Two experiments with rhesus monkeys show similarities to human memory processing and expand upon these findings. In a visual-memory experiment, monkeys saw lists of four different "travel-slide" pictures. After a delay (0, 1, 2, 10, 20, or 30 seconds later) following each list, the monkeys indicated whether a test picture presented in a different location was or was not in the list (Wright et al., 1985). Figure 1 (upper portion) shows the changes in the monkeys' four-item serial-position functions for three of the retention delays. Like humans, the monkeys' recency effect dissipated with retention delay. A new finding was the gradual appearance of the primacy effect with delay, and this finding was made possible by using much shorter lists than those used with humans. The primacy and recency effects were separately manipulated and dissociated by retention interval, and the benchmark U-shaped function emerged as a transitional function. Similar changes have been shown for humans (e.g., using four-or five-item lists of snowflake or kaleidoscope patterns), capuchin monkeys, and pigeons (Korsnes, 1995; Neath, 1993; Wright, 1999a; Wright et al., 1985). One issue was whether SPFs for other types of memory (e.g., auditory) would change with delay like those for visual memory.

In an auditory memory experiment, monkeys heard lists of four natural/environmental sounds. After a delay (0, 1, 2, 10, 20, or 30 seconds later) following each list, they had to touch one of two side speakers to indicate whether or not a test sound was in the list (Wright, 1998). As in the visual memory experiment, researchers drew from a large pool of sounds (520 in this case), each one unique to each day's trials. The most striking feature of the auditory memory SPFs (see Figure 1) is that their shape is opposite to that of the visual memory results. Initially, there was no recency effect. The recency effect appeared to lengthen with delay, and the primacy effect dissipated. Thus, evidence about how one memory system works may not reveal much about the workings of other memory systems: vision, auditory, taste, smell, and touch.
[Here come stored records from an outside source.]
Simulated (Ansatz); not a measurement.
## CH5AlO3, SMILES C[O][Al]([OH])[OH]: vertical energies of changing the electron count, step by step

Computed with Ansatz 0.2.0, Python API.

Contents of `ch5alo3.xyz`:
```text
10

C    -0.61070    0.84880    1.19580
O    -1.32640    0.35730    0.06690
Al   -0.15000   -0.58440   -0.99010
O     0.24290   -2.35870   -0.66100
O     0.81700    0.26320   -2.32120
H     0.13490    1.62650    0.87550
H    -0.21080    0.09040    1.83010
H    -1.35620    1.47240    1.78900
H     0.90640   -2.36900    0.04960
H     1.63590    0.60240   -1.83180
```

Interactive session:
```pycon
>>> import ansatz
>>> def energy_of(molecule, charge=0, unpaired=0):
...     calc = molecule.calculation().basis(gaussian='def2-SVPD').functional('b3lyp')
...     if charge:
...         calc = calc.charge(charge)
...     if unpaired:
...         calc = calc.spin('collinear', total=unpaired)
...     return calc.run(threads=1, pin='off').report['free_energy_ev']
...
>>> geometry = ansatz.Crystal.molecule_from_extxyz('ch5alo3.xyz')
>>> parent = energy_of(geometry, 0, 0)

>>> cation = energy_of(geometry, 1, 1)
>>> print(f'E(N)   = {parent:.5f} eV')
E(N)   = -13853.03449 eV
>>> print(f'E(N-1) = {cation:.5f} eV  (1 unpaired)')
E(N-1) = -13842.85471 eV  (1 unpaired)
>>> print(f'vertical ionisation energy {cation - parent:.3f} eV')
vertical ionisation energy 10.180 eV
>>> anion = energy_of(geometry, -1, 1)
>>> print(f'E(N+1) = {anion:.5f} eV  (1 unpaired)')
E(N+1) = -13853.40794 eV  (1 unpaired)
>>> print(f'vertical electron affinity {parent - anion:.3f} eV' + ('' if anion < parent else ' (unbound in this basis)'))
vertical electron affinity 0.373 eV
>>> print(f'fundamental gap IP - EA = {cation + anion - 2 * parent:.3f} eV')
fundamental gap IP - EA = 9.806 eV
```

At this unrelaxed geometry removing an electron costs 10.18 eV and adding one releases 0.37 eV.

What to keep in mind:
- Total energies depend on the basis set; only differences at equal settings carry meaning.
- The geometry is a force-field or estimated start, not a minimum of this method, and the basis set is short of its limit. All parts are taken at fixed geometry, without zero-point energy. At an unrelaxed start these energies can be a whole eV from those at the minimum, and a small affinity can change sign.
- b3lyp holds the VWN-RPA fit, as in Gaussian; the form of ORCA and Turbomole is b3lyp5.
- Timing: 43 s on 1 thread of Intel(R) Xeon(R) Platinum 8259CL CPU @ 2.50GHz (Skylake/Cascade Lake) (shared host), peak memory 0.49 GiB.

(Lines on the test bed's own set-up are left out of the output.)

Another finding is the counterintuitive one that memory—specifically, visual primacy and auditory recenty—can improve with time. Thus, mechanisms other than memory decay must be responsible for the SPFs. To explore possible mechanisms, researchers manipulated interference among auditory list items. The first list items were shown to interfere (proactively, i.e., forward in time) with the monkey's memory of the last list items (Wright, 1999b). Diminishing or eliminating this interference greatly enhanced memory for the last items, a result that ruled out lack of consolidation as an explanation of poor memory of the last list items. With long delays, the last list items interfered (retroactively, i.e., backward in time) with the monkey's memory of the first list items. Diminishing or eliminating this interference greatly improved memory of the first item, a result that ruled out forgetting (i.e., memory decay) as an explanation for poor memory of the first list items.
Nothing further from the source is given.